Walker grew impatient with the pace and tone of the Abolitionist movement, of which he was a part, beginning in New England. Slave rebellions such as that of Denmark Vesey seemed to be an answer to the slowness. Injustice was being committed at this very moment -- action was therefore required immediately. This was the tone with which Walker's 'Appeal' was infused. His message was rather shocking to white Americans, and Walker found ways to reach his own people in the South with this message. Vesey and others had used religious meetings as a means of gathering and organising; likewise, they found the Bible rich in material to support their cause. Walker did likewise, seizing upon biblical ideas of deliverance and justice.

Walker found himself becoming unpopular for his outspoken views. Many in the Abolitionist movement purposefully discouraged talk of rebellion, lawbreaking and violence. However, Walker was not convinced that this kind of change was the best in the situation -- he felt strongly that the Black people had to unite and fight, with the full support of God.

Walker further was mistrustful of white people's effort on the behalf of blacks, and doubtful that Southern white men would ever be willing to give up their position of power. Walker noted that even men like Jefferson believed in the racial idea of white superiority. Even in those placed where African-Americans would live as 'free' persons, they seemed forever destined to be in the eyes of the white majority second-class citizens. This to Walker clearly was not right. 'Are we men!! - I ask you, O my brethren! are we men? Did our Creator make us to be slaves to dust and ashes like ourselves?'

Walker began to view whites as the only Americans. He felt the sins of racism and slavery were so intrinsically American that it would be a contradiction for any black person to be an American. This racist sin permeated even through to the churches, which Walker held in contempt for their seeming complacency in the face of on-going injustice.

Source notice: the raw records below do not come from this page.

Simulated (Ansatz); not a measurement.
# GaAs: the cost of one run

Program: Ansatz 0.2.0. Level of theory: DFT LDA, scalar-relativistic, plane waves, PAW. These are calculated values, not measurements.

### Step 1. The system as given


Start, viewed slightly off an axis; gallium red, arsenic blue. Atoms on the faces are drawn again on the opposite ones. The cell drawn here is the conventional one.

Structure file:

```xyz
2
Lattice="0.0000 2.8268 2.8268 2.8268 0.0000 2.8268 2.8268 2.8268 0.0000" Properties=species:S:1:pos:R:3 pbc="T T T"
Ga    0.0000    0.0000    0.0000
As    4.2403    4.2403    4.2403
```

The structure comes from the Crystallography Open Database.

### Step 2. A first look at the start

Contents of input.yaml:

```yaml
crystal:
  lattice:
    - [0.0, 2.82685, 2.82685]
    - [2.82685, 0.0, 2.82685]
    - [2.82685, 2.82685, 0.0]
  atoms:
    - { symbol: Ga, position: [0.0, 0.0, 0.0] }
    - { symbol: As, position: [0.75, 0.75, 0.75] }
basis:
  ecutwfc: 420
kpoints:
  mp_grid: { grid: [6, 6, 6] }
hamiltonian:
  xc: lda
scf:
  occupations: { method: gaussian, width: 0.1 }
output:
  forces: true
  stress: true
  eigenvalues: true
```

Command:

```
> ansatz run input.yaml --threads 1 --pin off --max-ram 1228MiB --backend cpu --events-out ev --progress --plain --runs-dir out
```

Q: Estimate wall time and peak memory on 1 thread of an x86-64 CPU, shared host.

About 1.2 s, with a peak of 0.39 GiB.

And yet, one of the key elements throughout Walker's 'Appeal', for all its radical viewpoints, which no other Abolitionists seemed to have picked up after Walker's death in 1830, is hope. 'I verily believe that God has something in reserve for us, which, when he shall have poured it out upon us, will repay us for all our suffering and miseries.' Walker had no qualms about allowing that he wanted to destroy the status quo in society; however, he was not an advocate of wanton violence and bloodshed. He said that is was incorrect to assume that he was asking for civil war of any kind, but that he was simply asking for basic human rights to be enforced for all people.

This calls for rights and justice, the very basic call to recognise the humanity in all people, is a primary element of Walker's 'Appeal'. The time to rise up and take back humanity which had been stripped away by the white slave traders was, to Walker, clearly at hand.

Like the biblical prophets, Walker understood that what he was doing was dangerous. However, Walker saw his writing as a call from God, a call that could not be put away. The call to justice, the call to right the wrongs in society, the call to action against an evil oppressor, are reminiscent of the Hebrew prophets.

Although Walker's call and prophecy never took the shape he himself might have imagined it, his words inspired many and discomfited more. Some forms of injustice take many voices, many martyrs, before they are addressed. Walker was one of these.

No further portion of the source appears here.